Re: [PATCH v5 4/5] Inter-VM shared memory PCI device

[Date Prev][Date Next][Thread Prev][Thread Next][Date Index][Thread Index]

 



On 04/21/2010 08:53 PM, Cam Macdonell wrote:
Support an inter-vm shared memory device that maps a shared-memory object as a
PCI device in the guest.  This patch also supports interrupts between guest by
communicating over a unix domain socket.  This patch applies to the qemu-kvm
repository.

     -device ivshmem,size=<size in format accepted by -m>[,shm=<shm name>]

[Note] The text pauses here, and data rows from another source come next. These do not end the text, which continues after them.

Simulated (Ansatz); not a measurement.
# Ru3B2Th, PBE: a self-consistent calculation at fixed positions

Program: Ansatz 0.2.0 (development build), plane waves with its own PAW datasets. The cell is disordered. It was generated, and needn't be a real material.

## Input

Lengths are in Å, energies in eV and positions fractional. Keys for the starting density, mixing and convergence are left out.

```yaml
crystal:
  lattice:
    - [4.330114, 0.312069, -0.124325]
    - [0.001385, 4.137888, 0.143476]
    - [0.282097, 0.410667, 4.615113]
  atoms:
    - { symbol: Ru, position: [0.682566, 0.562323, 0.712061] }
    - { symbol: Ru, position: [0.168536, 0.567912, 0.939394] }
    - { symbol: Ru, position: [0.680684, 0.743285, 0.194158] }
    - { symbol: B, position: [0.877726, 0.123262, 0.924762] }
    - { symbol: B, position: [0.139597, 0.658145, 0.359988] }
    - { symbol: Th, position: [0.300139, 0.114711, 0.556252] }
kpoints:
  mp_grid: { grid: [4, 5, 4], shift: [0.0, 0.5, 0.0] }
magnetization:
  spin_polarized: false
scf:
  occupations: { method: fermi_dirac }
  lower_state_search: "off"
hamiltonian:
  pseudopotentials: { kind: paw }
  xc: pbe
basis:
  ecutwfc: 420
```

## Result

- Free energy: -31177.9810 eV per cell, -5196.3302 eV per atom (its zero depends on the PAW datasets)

Interrupts are supported between multiple VMs by using a shared memory server
by using a chardev socket.

     -device ivshmem,size=<size in format accepted by -m>[,shm=<shm name>]
                     [,chardev=<id>][,msi=on][,irqfd=on][,vectors=n]
     -chardev socket,path=<path>,id=<id>

(shared memory server is qemu.git/contrib/ivshmem-server)

Sample programs and init scripts are in a git repo here:


+typedef struct EventfdEntry {
+    PCIDevice *pdev;
+    int vector;
+} EventfdEntry;
+
+typedef struct IVShmemState {
+    PCIDevice dev;
+    uint32_t intrmask;
+    uint32_t intrstatus;
+    uint32_t doorbell;
+
+    CharDriverState * chr;
+    CharDriverState ** eventfd_chr;
+    int ivshmem_mmio_io_addr;
+
+    pcibus_t mmio_addr;
+    unsigned long ivshmem_offset;
+    uint64_t ivshmem_size; /* size of shared memory region */
+    int shm_fd; /* shared memory file descriptor */
+
+    int nr_allocated_vms;
+    /* array of eventfds for each guest */
+    int ** eventfds;
+    /* keep track of # of eventfds for each guest*/
+    int * eventfds_posn_count;

More readable:

  typedef struct Peer {
      int nb_eventfds;
      int *eventfds;
  } Peer;
  int nb_peers;
  Peer *peers;

Does eventfd_chr need to be there as well?

+
+    int nr_alloc_guests;
+    int vm_id;
+    int num_eventfds;
+    uint32_t vectors;
+    uint32_t features;
+    EventfdEntry *eventfd_table;
+
+    char * shmobj;
+    char * sizearg;

Does this need to be part of the state?

+} IVShmemState;
+
+/* registers for the Inter-VM shared memory device */
+enum ivshmem_registers {
+    IntrMask = 0,
+    IntrStatus = 4,
+    IVPosition = 8,
+    Doorbell = 12,
+};
+
+static inline uint32_t ivshmem_has_feature(IVShmemState *ivs, int feature) {
+    return (ivs->features&  (1<<  feature));
+}
+
+static inline int is_power_of_two(int x) {
+    return (x&  (x-1)) == 0;
+}

argument needs to be uint64_t to avoid overflow with large BARs. Return type can be bool.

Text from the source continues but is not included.